Bespoke Solutions for Gaming
When it comes to gaming, accessories alone are a billion dollar industry. Since gamers spend so long in certain positions and postures that can be unhealthy, products like these could aid in relieving a lot of the bodily stress they may endure. It may not sound like much, but these sorts of activities can pose cumulative health hazards. This can be particularly strenuous on the spine and the wrists.
UNYQ and Ikea are joined by Area Academy as consultants. This e-sports company brings in an educational background for better information and research. Similarly, Carbon provided the 3D printing technology. Both companies also previously unveiled the UBIK, and ergonomic chair. Aside from 3D printing, they also used body-scanning to customize the lattice inserts to suit a gamers ideal posture. The project may even expand beyond the realm of gaming into other areas eventually.

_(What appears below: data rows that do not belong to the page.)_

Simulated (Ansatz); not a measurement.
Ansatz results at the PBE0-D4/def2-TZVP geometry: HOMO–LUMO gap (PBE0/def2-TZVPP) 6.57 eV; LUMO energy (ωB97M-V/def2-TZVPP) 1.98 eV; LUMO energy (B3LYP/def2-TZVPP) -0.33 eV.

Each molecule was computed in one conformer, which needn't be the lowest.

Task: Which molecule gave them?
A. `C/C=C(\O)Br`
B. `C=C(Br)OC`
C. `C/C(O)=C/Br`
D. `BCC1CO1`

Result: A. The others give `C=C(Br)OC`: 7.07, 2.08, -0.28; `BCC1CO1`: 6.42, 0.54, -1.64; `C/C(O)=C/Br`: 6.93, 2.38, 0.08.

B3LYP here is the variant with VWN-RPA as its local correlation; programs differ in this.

Michael Nikolic, Creative Leader at IKEA of Sweden, said, “This is an exciting partnership for IKEA. UNYQ has developed a method of creating solutions that fit everyone’s unique needs and tastes, letting customers take design into their own hands. It is a great way to give customers exactly what they want, and it also minimizes waste as production is directly aligned with demand and there is no inventory. We are really looking forward to see where this new way of working will take us and are excited to continue to collaborate with UNYQ.”